The Rogue Mission, Vision & Manifesto
The Rogue Mission
Our mission is to create the highest quality theatre possible, challenging, stretching, and invigorating our community.
We emphasize
LANGUAGE
by placing primary value on quality language and literature
ENSEMBLE
by developing performers who seek continuous improvement and creating an academy for training ourselves and emerging theatre artists
CHALLENGING IDEAS
by presenting plays which offer complex and provocative points of view related to important social, political, and personal issues
The Rogue Manifesto
Article I
The theatre is a place for us to question our assumptions and encounter new ideas. It is a place to appreciate points of view impossible to see in any other way. It is a place where symbol, language, ritual, and character meet and mix and lend color and texture to our lives. It reveals in the human spirit that quality we call divine. A community so enriched can only thrive.
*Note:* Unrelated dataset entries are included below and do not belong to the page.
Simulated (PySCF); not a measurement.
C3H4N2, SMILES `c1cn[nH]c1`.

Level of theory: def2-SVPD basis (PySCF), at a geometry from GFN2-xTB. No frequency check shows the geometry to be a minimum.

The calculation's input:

In 2003, Cynthia Meier and I were reading a new play for Old Pueblo Playwrights, and decided, more or less on a whim, to get together and work on scenes from A Moon for the Misbegotten by Eugene O’Neill. Roles that we loved dearly in age ranges that were rapidly slipping through our fingers. We had both admired the play for some time, and were impressed with one another’s talents, and wanted a forum to work with good people on a very good script. Since then we have worked on several scenes and have performed them successfully in educational settings.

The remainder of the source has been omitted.